You don’t have to be reliant on your monthly electric bill to enlighten you on your home electricity usage. There are devices that can help you identify your biggest household electricity loads and calculate electrical expenses, which can help you convince your family to adopt energy-saving behaviors.
Plug-In Watt Meter
By measuring the watts of electrical devices, a watt meter helps you find your home’s energy hogs and their costs. These inexpensive, easy-to-use meters can be found online or in hardware stores, and come as handheld devices or in the form of power strips. Simply plug any electrical device into the meter, and plug the meter into a socket. Turn on the device, and the meter’s LCD display tells you how much electricity the item is drawing at that moment, or leave it plugged in to see the energy usage over a period of time. Most meters allow you to enter your electric company’s cost per kilowatt hour (check your electric bill for the rate), and then calculate cost by the day, month, or year.
Use your watt meter on an old freezer in the basement or a space heater while it warms up a cold room. You may be surprised enough at the costs that you’ll feel compelled to test all of your appliances, televisions, and computers. Don’t forget to check your cell phone charger even when your phone is not plugged into it! If you plan to buy a new appliance, use the meter to measure your current one, and compare its wattage/cost with the projected cost of new ones in the store.
Whole House Energy Monitor
Gain even more insight about energy usage and power costs with a whole house energy monitor. Typically, these monitors connect to your home’s main breaker panel, electric meter or electrical supply cables. You can install the system yourself, but it is safer to have an electrician do it for you. Once set up, the monitor provides real-time usage readings every 3-30 seconds from either a wireless counter top monitor, a website, or a smartphone app. Basic systems display your home’s total power usage so you can see the time of day or months you use the most energy. The monitors give you a direct cost readout and will archive years of data.
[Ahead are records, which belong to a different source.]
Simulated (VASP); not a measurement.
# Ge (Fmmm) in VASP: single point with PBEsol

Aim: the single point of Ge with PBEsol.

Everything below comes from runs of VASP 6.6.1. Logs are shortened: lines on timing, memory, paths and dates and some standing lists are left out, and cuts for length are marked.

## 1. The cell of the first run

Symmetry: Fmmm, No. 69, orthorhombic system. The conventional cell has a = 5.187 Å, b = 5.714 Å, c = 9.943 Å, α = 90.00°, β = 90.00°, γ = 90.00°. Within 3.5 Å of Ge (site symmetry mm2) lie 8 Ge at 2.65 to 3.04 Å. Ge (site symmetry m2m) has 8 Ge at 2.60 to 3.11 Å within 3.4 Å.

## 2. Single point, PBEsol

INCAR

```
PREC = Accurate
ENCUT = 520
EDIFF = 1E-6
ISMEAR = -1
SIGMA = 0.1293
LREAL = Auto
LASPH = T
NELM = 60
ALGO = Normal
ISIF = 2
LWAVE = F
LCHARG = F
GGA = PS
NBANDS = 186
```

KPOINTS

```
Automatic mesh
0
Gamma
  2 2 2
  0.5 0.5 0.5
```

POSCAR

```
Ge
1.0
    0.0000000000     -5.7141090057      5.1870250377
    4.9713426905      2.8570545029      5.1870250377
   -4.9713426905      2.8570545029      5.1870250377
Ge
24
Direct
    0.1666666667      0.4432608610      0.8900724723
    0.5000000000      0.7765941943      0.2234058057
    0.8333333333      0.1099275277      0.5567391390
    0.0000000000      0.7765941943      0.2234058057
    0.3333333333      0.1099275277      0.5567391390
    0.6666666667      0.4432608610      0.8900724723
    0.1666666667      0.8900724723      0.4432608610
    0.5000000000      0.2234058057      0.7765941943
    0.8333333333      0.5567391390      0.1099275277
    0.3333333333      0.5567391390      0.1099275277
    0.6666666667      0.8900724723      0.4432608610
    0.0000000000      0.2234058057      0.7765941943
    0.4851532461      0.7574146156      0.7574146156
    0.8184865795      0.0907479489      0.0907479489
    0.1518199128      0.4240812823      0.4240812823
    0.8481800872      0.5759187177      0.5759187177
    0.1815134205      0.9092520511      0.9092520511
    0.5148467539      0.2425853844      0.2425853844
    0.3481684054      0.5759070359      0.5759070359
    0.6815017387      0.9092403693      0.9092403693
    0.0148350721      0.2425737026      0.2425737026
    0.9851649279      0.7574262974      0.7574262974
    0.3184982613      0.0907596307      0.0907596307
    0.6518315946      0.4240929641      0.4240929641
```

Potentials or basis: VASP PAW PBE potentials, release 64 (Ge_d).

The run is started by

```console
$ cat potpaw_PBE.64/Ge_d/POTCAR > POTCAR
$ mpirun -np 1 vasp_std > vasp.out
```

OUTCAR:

Also found online and in stores, whole house monitors are ideal for calculating costs on non-plug components, such as alarm systems, lighting circuits or central air units. But depending on your home’s electrical setup, more advanced systems will also gather data for individual rooms, circuits and appliances, and allow you to raise or lower thermostat temperatures remotely. Many monitors allow you to set daily energy targets to alert you via email or text when you’ve exceeded your total.
Whether you use a simple meter or an advanced monitor, you will get a return on your investment only if you use the data to help you determine how to adjust your family’s energy consumption. Then with a strategy in place, you can begin to reap the benefits of saving money on your home energy bills!